Congress returns for the last month of the fiscal year with some key challenges before them and only a handful of days to act. In addition to immediate September needs, Congress will also have to deal with some additional must-pass legislation before the end of 2015. In this category, Congress must grapple with an expiring transportation fund (now on a three-month extension), a debt ceiling increase, some expiring tax breaks, and some expiring reauthorizations.
For September, first off are appropriations for FY 2016. None of the twelve bills have been sent to the President so a continuing resolution (CR) to provide funding on October 1 will be required. Senate Democrats have blocked action on the appropriations measures in that body waiting for a more realistic set of budget caps but a bipartisan renegotiation of the caps has not happened and the Republican leadership has not made a move to open such talks. On the House side Republican leadership blocked further debate when the Interior Department bill got bogged down in a debate over the confederate flag. Neither house has debated a Labor-HHS-Education appropriations beyond the committee level.
The biggest challenge that will become clearer this week is the growing desire of some conservative members of Congress to push a defunding of Planned Parenthood as part of any temporary or long term funding extension. If that happens Congressional Democrats and the President would oppose any funding measure which could result in an October 1 shutdown.
The Congress has only 12 business days scheduled in this month. Before the end of the fiscal year both houses will debate the Iran agreement that the Administration has negotiated by September 17, Congress will break for the Jewish holidays of Rosh Hashanah and Yom Kippur, and on September 24, Pope Francis will address the Congress. In addition to appropriations there are a number of expiring programs that must be addressed including TANF (Temporary Assistance for Needy Families) cash assistance block grant. The hoped for reauthorization of that law may be fading.

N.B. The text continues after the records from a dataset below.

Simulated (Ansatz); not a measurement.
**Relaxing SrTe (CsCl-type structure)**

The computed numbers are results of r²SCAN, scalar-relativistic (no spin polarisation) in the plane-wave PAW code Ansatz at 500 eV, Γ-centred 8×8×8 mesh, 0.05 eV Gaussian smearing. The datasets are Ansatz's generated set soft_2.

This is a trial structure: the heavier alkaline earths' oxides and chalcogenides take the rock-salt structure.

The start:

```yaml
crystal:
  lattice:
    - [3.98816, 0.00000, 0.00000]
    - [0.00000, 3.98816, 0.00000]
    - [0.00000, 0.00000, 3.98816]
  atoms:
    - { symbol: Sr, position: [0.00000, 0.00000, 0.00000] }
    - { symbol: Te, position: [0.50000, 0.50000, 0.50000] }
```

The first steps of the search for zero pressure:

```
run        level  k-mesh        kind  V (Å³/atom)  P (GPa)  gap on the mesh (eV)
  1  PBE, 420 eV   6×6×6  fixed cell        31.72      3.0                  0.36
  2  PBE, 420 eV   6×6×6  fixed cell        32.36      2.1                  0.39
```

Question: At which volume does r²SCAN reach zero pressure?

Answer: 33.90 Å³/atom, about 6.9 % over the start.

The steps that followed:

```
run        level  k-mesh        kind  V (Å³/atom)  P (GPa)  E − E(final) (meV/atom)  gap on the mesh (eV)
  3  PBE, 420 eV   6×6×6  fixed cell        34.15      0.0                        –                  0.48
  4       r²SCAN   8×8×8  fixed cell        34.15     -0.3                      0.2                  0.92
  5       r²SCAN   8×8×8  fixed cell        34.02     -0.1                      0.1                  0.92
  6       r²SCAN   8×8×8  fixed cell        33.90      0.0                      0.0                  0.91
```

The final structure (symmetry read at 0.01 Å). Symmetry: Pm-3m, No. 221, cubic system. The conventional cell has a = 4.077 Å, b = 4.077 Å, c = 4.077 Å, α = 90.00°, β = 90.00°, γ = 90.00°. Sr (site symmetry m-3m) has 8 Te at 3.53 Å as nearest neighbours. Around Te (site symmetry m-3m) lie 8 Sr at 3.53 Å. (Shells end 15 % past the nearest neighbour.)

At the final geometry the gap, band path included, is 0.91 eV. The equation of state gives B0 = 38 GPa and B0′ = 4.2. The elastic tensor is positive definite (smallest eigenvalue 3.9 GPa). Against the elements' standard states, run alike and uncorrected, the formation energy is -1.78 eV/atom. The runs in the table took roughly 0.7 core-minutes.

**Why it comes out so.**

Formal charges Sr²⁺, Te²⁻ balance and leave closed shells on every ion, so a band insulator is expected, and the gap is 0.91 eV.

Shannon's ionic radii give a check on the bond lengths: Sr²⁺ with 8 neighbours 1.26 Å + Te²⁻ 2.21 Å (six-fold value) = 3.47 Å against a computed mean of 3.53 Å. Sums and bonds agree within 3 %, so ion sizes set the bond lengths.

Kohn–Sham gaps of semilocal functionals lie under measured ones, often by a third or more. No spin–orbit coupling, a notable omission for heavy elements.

There are also a host of programs that require a reauthorization but these programs will continue to get funded without one. These include the ESEA education law (see below), child nutrition, CAPTA and all the programs that are a part of the CAPTA five year reauthorization including the Community-Based Child Abuse Prevention (CB-CAP), Family Violence Prevention Act, Adoption Opportunities Act and Abandoned Infants programs—although the last one is likely to be unfunded.